Staffing firm for APD faces suit
Select Staffing also accused of not taking timely action
Lawsuit charges agency mishandled harassment charges by workers at APD
The U.S. Equal Employment Opportunity Commission has filed a lawsuit against an Albuquerque staffing firm, claiming at least four female employees working at the Albuquerque Police Department were harassed and that the firm did not appropriately handle the employees’ complaints.
The lawsuit is the latest development in a three-year legal battle involving harassment allegations at the department’s Inspection of Public Records Act Unit. The allegations were made by four women — Roberta Archuleta, Tiffani Dix, Barbara Houston and Christella Sanchez — hired through Real Time Staffing Services Inc., doing business as Select Staffing.
Select Staffing said in a statement provided through an attorney that it “was never apprised of (the alleged harassment) on a contemporaneous basis … (and) Select intends to vigorously defend itself in this lawsuit.”

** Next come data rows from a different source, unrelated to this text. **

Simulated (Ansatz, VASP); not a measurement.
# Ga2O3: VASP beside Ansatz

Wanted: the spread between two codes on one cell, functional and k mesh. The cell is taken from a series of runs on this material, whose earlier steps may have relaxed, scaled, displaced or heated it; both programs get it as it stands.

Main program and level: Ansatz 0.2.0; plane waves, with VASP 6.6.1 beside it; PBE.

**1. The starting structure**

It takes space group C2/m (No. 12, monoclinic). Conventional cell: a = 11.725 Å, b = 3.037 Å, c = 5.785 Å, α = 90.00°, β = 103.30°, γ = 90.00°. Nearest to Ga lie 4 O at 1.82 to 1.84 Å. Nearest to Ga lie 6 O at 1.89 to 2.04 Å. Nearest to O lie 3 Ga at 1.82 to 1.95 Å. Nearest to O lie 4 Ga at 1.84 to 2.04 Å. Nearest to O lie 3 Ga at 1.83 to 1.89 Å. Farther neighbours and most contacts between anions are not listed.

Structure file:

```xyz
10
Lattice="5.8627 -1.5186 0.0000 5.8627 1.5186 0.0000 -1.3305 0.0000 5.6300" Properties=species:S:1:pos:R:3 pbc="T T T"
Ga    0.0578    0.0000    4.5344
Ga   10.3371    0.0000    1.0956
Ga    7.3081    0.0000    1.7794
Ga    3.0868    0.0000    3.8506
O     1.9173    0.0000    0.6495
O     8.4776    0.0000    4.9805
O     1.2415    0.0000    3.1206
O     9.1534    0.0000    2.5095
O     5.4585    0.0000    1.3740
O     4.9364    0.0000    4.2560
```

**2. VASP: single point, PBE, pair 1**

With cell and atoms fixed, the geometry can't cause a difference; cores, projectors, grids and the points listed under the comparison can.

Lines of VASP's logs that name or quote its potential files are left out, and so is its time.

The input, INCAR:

In an email, an APD spokesman said the city’s new administration has “directed that all existing city employees undergo sexual harassment training,” a process he said is underway.
Loretta Medina, the EEOC’s supervising trial attorney in the case, told the Journal that the conduct alleged in the suit is “egregious and surprising for a police department.” She described the lawsuit as a “message for staffing agencies that they are responsible for protecting their employees, and for ensuring that any harassment experienced by those employees stops immediately.”
Medina said any potential action taken against the APD as a result of the EEOC’s investigation and subsequent lawsuit would be handled by the Department of Justice, which has not yet responded to a request for comment.
The suit was filed in U.S. District Court in New Mexico after the parties failed to reach a voluntary settlement, according to an EEOC news release.
The lawsuit claims at least four women were subjected to sexual harassment “by supervisory or managerial officials and/or coworkers” at APD in late 2014 and early 2015, and that Select Staffing failed to “take timely
preventative or remedial actions” in response to repeated complaints by the women.
Among the conduct experienced by women assigned to the APD unit, according to the suit:
■ “Touching, slapping, hitting or kicking of their buttocks and other body parts”
■ Grabbing or otherwise touching of the women’s breasts
■ Name-calling such as “whore,” “c...t” and “sluts”
■ Throwing objects at the women to demean them
The commission seeks back wages, and compensatory and punitive damages for the four women named in the suit, and “similarly situated female employees of … Select Staffing,” as well as a “permanent injunction against the company from engaging in any further gender-discriminatory practices” and a court order requiring the company to institute various workplace harassment policies.
Attorney David Foster, who has represented the four women in legal actions against the APD dating back to 2015, described former APD records custodian Reynaldo Chavez as a “central player” in complaints that gave rise to the EEOC’s investigation. Among the allegations in those documents are that Chavez and other APD supervisors harassed the women and warned them against reporting their concerns to the city.
Chavez was fired by the department in 2015 after a misconduct investigation. Chavez filed a whistleblower lawsuit against the department alleging his termination was due to the fact that he had raised concerns about the department’s alleged violations of state public record law.
An attorney representing Chavez did not respond to a request for comment. Chavez denied the misconduct allegations against him in his whistleblower lawsuit.
Foster said the women had been in settlement negotiations with the city, on behalf of APD, earlier this year through the commission’s conciliation process. Those ended around May 21, according to Foster, when the city “made one low-ball offer to resolve the case, then cut off any further negotiations.”
“For (Albuquerque Mayor Tim Keller) who has been so vocal about stopping sexual harassment, it speaks volumes that he would cut off any further negotiations,” said Foster.
A spokeswoman for the mayor’s office said in an email that Keller takes harassment allegations seriously and “has worked diligently to strengthen the city’s sexual harassment policy.”